What parts of APL and Lisp inspired the design of fastai v2

Hi,
Jeremy mentions(in the video for Lesson 1) that the design of fastai v2 was inspired by APL and Lisp. I would love to know what those design/implementation decisions were(specifically APL).

Hi Rabraham

A Programming Language APL was designed to be mathematical so involved operations on vectors. It used mathematical symbols so required a special Greek alphabet keyboard. Jeremy said it was the broadcasting element which was the important language. For example you might use it to calculate eigenvectors. It was used the 1980 to provided user tools for example A Departmental Reporting System (IBM) was written in APL.

Lots of Irrelevant Silly Parentheses (LISP) as it was jokingly known was a popular language for teaching students about AI in the 1970’s.

Both were designed to focus on the solution rather than the mechanics approach of the 3rd generation languages such as COBOL and ALGOL.

Although it is important to differentiate between language concepts and programming because such concepts could still be coded in assembler.

Regards Conwyn

Hi Conwyn,
Thanks! I should have given more detail. I’ve worked in Common Lisp and am familiar with APL(side note: there is this wonderful paper which excites me. https://dl.acm.org/doi/pdf/10.1145/3315454.3329960).
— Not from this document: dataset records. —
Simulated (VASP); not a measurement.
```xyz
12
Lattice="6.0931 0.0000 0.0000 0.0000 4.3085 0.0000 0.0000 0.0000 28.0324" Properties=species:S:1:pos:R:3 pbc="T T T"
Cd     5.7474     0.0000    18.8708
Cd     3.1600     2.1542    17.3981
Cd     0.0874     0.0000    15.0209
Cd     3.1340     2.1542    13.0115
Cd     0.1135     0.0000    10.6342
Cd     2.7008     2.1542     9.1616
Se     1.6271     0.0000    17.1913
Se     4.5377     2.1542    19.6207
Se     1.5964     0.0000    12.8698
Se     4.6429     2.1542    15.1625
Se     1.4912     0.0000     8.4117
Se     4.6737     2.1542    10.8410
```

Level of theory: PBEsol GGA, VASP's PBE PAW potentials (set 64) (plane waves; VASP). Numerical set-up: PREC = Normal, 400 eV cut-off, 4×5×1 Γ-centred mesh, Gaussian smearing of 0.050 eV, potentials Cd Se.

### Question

I was curious about it’s impact on implementation of the fastai v2 api design (e.g. function signatures, classes etc.)

Cheers,
Rajiv

Hi Rabraham
Yes APL is a natural fit for the Wx+b of deep learning. I conducted a though exercise whilst I was washing the dinnerware. I suppose the big question is how does the APL generate the code to run on the GPU. You could either generate CUDA or C like programs that the GPU support. It has been nearly 40 years since I used APL but even then ADI existed to read external files. In 2019 Part 2 last year we looked at using Swift to replace Python. It might be an interesting amusement to use APL. I think the class is just a consequent of everybody being forced to learn C++ until thank goodness C# came along (C++ – the bad bits) and I must admit I must of missed when Jeremy said LISP although Chris Lattner did mention FORTRAN last year. It would be interesting if Jeremy or Silvan replied.
Regards Conwyn

That’s wonderful that you have coded in APL. I’m going through J right now to learn the syntax. I’m hoping to take that as an inspiration and make a Python library(though numpy is said to be inspired by APL).
Dyalog APL has something to say on GPUs(https://www.dyalog.com/uploads/conference/dyalog17/presentations/U04_APL_on_GPUs_Progress_Report.pdf)

Yes, let’s wait for Jeremy or Silvan to reply.